The European Union's new rules for cryptocurrency exchanges start on December 30, 2024. However, delays from regulators mean that states and companies have only a few weeks to get the necessary licenses. This situation raises concerns about the future of crypto trading in Europe.

Crypto businesses may have to stop their services in the nearly $1 trillion European market unless they get more time to comply with the EU’s Markets in Crypto-Assets (MiCA) regulation. A group of trade associations sent a letter to the European Securities and Markets Authority (ESMA) warning that without additional time, the market's reputation and customer trust could suffer.

The letter, reviewed by DL News, states that failing to meet the compliance timeline could hinder users' ability to trade. It warns of serious consequences for customers across all EU member states. The signatories include the European Crypto Initiative, Blockchain for Europe, and several other organizations.

As the next phase of MiCA rolls out, new rules will apply to crypto asset service providers (CASPs), including exchanges and wallet providers. While many see these new laws as essential for growth in the crypto industry, representatives worry that slow regulatory processes could prevent them from taking advantage of new opportunities.

Recently, the EU finalized the implementing rules for MiCA, which detail the requirements for state regulators and crypto firms. Each CASP must be authorized by its local regulator under MiCA. This process involves a lot of paperwork and compliance checks.

Once a CASP gets authorized in one EU state, it can operate across the entire bloc. This is a major benefit known as MiCA’s passporting provision. However, CASPs can’t start authorizing companies until they receive the rules from ESMA. The regulator submitted these rules to the European Commission on October 16, and they were endorsed on October 31. This timeline leaves state regulators with only a few weeks to set their authorization requirements and approve firms before the December 30 deadline.

MiCA does allow for a transition period of up to 18 months for companies to adapt from existing local regulations. However, trade associations argue that this grace period may not be enough. Some countries could still force crypto firms to halt cross-border services. MiCA lets individual countries choose different grace periods within the 18-month limit. For example, Denmark, France, and Greece opted for the full 18 months, while Ireland chose 12 months, and Lithuania only five months.

The application process takes time and involves a lot of documentation. Because ESMA finalized the rules late, the timeline for authorizations may stretch beyond many countries' grace periods. For instance, a firm in Poland that completes its application by May 2025 may still have to stop operations in Lithuania if that country's grace period has expired. This situation threatens the effectiveness of MiCA’s passporting provisions, which are a key advantage for CASPs.

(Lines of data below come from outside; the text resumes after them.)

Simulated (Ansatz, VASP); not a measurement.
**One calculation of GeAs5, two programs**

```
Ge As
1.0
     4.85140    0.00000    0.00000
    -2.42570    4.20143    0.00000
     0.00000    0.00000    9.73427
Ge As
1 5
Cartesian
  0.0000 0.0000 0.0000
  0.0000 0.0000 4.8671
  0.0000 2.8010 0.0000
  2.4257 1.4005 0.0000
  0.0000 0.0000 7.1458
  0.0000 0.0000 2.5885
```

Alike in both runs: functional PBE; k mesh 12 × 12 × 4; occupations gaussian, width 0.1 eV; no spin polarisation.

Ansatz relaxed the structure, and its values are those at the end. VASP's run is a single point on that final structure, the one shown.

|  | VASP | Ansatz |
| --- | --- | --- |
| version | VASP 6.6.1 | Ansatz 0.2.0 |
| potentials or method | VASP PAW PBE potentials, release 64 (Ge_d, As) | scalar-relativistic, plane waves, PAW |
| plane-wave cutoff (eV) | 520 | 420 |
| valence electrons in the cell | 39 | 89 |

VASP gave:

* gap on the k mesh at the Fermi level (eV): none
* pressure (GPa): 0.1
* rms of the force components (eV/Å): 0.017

Lobbyists are urging ESMA to extend the authorization grace period for MiCA to the end of June. “This would reduce regulatory uncertainty and allow CASPs to continue services while applications are being processed,” said Vyara Savova, a senior policy expert with the European Crypto Initiative. Savova also suggested that ESMA could help by asking member states to align their timelines and extend their grace periods. ESMA has not yet responded to requests for comment.